Chapter 7
Conclusion

In this thesis, I have presented the design and evaluation for HumanProof and ProofWidgets. In this chapter I will conclude the thesis by reflecting on the research questions given in Chapter 1 and talking about further work.

# 7.1. Revisiting the research questions

Let's review the research questions that I set out to answer in Section 1.2 and outline the contributions that I have made towards them.

## 7.1.1. What constitutes a human-like, understandable proof?

Identify what 'human-like' and 'understandable' mean to different people.

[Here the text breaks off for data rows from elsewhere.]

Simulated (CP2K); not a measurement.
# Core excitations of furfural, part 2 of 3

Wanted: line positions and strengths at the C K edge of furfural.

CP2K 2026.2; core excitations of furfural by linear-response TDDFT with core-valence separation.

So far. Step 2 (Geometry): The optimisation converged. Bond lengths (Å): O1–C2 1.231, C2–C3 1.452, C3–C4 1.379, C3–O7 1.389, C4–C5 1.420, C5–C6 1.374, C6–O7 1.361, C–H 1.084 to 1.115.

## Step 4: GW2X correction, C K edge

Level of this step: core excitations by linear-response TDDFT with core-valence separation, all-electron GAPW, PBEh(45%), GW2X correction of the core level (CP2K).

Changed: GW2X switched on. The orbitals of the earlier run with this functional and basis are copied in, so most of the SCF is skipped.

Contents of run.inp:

In Section 2.5, I investigated the work of other mathematicians and mathematics educators on the question of what it means to understand a proof of a theorem. This review took me from educational research to the works of Spinoza, but yielded little in the way of explicit answers to this question. In Chapter 6, I asked some students of mathematics at the University of Cambridge what features of a proof made it understandable to them. The participants remarked that a proof being understandable is a function of numerous factors: providing the intuition or motivation of a proof first, signposting the purpose of various sections of a proof and providing the right level of detail. One thing that was frequently stressed, however, was that syntax and notation of proofs only played a minor role in how understandable a proof is; while unfamiliar syntax only hinders understanding temporarily and may be overcome by becoming familiar with the notation.

Distinguish between human-like and machine-like in the context of ITP. A similar review was undertaken in Section 2.6 for what constitutes 'human-like' reasoning. The topic has received attention from early efforts to create proof assistants and automated theorem provers up to the present day. My conclusion from this review is that 'human-like' is best understood as referring to a general approach to ATP algorithm design, in contrast to 'machine-like'. Human-like proving techniques emphasise reasoning methods that are compatible with how humans reason, in the sense that a proof is intelligible for a human. Pre-80s, for example, Robinson's resolution theorem proving was the dominant architecture of provers [BG01[BG01]Bachmair, Leo; Ganzinger, HaraldResolution theorem proving (2001)Handbook of automated reasoninghttps://www.sciencedirect.com/book/9780444508133/handbook-of-automated-reasoning]. However as noted by Bledsoe [Ble81[Ble81]Bledsoe, Woodrow WNon-resolution theorem proving (1981)Readings in Artificial Intelligencehttps://doi.org/10.1016/0004-3702(77)90012-1], repeated application of the resolution rule (A ∨ B) ∧ (¬A ∨ C) ⊢ B ∨ C can hardly be called 'human-like', and such a proof would not be found in a mathematical textbook. Since human-like is defined more in terms of what it is not, there are a wide variety of approaches which may all be described as human-like: proof planning, diagrammatic reasoning, and graphical discourse models. I chose to focus on human-like logical reasoning and modelling how an undergraduate may approach writing a proof.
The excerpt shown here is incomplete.